Teng Nan-kuang, Anti-Communist Patriot, 1953, gelatin silver photograph, 40.5 x 50.5cm

Teng Nan-kuang, Anti-Communist Patriot, 1953, gelatin silver photograph, 40.5 x 50.5cm

Exhibition Space: Tension and turmoil

When the Kuomintang Chinese Nationalist Party fled mainland China in 1949 following civil war defeat to the Communist Party of China, their destination was the nearby island of Taiwan.

The tension filled decades that followed were explored at a recent Australian Centre on China in the World exhibition as AARON WALKER discovers.

The man's name isn't known. Tattooed across his chest is the flag of the Kuomintang Chinese Nationalist Party.

Underneath the flag are the words "Kill Mao", the Chairman of the Communist Party of China.

The image is confronting. Standing shirtless and tall with impeccable posture, he is surrounded by men in military garb.

It's hard to escape the feeling that the now-anonymous man is in some kind of trouble for his defiant tattooed statement.
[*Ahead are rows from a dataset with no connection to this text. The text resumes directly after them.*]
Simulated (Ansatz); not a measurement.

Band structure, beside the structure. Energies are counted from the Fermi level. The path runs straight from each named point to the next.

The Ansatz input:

The image was taken in 1953 by Taiwanese photographer Teng Nan-kuang and it is simply titled Anti-Communist Patriot. It was one of 44 artworks on display at the Australian Centre on China in the World's exhibition Between - Picturing 1950-1960s Taiwan.

The photographs, paintings, woodblock prints and sketches, on-loan from the National Museum of History in Taipei, offer diverse snapshots of everyday life in Taiwan during the political and social changes of the 1950s and 1960s through the eyes of 15 artists and photographers.